StdinEvent contains the name of an event that Wheel::Run emits
whenever everything queued by its put() method has been flushed to the
child's STDIN handle. It is the equivalent to POE::Wheel::ReadWrite's
FlushedEvent.
StdinEvent comes with only one additional parameter: ARG0 contains
the unique ID for the wheel that sent the event.
StdoutEvent contains the name of an event that Wheel::Run emits
whenever the child process writes something to its STDOUT filehandle.
In other words, whatever the child prints to STDOUT, the parent
receives a StdoutEvent---provided that the child prints something
compatible with the parent's StdoutFilter.

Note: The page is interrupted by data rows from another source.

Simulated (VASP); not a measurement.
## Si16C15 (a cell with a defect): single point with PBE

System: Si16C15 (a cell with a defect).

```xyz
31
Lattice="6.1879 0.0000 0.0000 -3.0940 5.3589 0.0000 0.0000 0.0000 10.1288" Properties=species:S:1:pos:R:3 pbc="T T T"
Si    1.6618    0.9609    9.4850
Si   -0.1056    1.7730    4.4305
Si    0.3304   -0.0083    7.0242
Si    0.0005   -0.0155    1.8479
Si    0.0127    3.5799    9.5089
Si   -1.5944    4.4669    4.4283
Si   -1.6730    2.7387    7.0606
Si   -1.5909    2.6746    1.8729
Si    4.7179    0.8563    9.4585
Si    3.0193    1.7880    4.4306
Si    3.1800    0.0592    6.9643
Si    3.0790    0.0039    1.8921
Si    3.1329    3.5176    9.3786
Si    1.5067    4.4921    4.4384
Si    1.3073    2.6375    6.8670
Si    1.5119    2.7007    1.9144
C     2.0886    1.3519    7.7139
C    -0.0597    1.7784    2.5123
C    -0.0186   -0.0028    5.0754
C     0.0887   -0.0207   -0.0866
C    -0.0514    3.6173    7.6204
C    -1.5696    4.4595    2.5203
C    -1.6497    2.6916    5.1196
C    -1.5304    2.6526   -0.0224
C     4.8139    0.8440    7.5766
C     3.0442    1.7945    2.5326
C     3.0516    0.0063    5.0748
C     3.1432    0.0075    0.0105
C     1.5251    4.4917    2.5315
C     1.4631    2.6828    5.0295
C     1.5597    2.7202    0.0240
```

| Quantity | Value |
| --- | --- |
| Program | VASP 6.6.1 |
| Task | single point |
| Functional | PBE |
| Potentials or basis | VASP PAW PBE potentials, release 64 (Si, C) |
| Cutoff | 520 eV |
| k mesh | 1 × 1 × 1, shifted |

StdoutEvent comes with two parameters. ARG0 contains the
information that the child wrote to STDOUT. ARG1 holds the unique
ID of the wheel that read the output.
sub stdout_state {
my ($heap, $input, $wheel_id) = @_[HEAP, ARG0, ARG1];
print "Child process in wheel $wheel_id wrote to STDOUT: $input\n";
}
StderrEvent behaves exactly as StdoutEvent, except for data the child
process writes to its STDERR filehandle.
StderrEvent comes with two parameters. ARG0 contains the
information that the child wrote to STDERR. ARG1 holds the unique
ID of the wheel that read the output.
sub stderr_state {
my ($heap, $input, $wheel_id) = @_[HEAP, ARG0, ARG1];
print "Child process in wheel $wheel_id wrote to STDERR: $input\n";
}
This is a filehandle or filename to which standard output will be redirected.
It is an error to use this option together with StdoutEvent. This is useful
in case your program needs to have standard I/O, but do not actually care for
its contents to be visible to the parent.
Just like RedirectStdout, but with standard error. It is an error to use this
together with StderrEvent
This is a filehandle or filename which the child process will use as its
standard input. It is an error to use this option with StdinEvent
This will redirect stderr and stdout to the same filehandle. This is equivalent
to do doing something like
$ something > /path/to/output 2>&1
in bourne shell.
While output filehandles will be closed if there are no events to be received on
them, stdin is open by default - because lack of an event handler does not
necessarily mean there is no desired input stream. This option explicitly
disables the creation of an IPC stdin conduit.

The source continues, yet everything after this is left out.